Skip to content

How to Stream OTLP to Parquet

import PostLogRecord from ’../../../components/docs/PostLogRecord.astro’; import StopCleanly from ’../../../components/docs/StopCleanly.astro’;

Use the duckdb-otlp Docker image in parquet mode to stream OTLP/HTTP exports into partitioned Parquet files.

Use this when you want ordinary DuckDB-readable files instead of a lakehouse catalog. The Parquet dataset is the only durable store — the daemon keeps no local copy of the data. Each seal writes the buffered rows to the configured Parquet root:

<export-root>/<table>/year=YYYY/month=MM/day=DD/*.parquet

PARQUET_EXPORT_PATH can be a local path such as /data/otlp-parquet or a DuckDB-writable URI such as s3://bucket/prefix.

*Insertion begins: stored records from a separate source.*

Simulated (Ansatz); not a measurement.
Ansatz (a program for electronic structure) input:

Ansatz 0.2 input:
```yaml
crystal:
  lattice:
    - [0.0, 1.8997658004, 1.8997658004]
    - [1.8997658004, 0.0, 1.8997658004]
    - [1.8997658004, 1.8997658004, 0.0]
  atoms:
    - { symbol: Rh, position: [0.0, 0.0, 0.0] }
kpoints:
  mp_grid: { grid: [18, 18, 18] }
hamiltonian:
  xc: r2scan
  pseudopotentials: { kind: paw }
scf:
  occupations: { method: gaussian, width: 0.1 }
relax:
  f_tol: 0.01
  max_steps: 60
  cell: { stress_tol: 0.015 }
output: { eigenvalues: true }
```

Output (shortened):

Live ingestion uses OTLP/HTTP on port 4318. WASM builds do not include the ingest server.

Create parquet.env:

DUCKDB_MODE=parquet
DUCKDB_OTLP_TOKEN=dev-token-123456
DUCKDB_SCHEMA=otlp
PARQUET_EXPORT_PATH=/data/otlp-parquet
DUCKDB_QUACK_ENABLED=1
DUCKDB_QUACK_ADDR=0.0.0.0:9494
DUCKDB_QUACK_TOKEN=dev-quack-token-123456

If you omit PARQUET_EXPORT_PATH, the daemon writes to /data/parquet.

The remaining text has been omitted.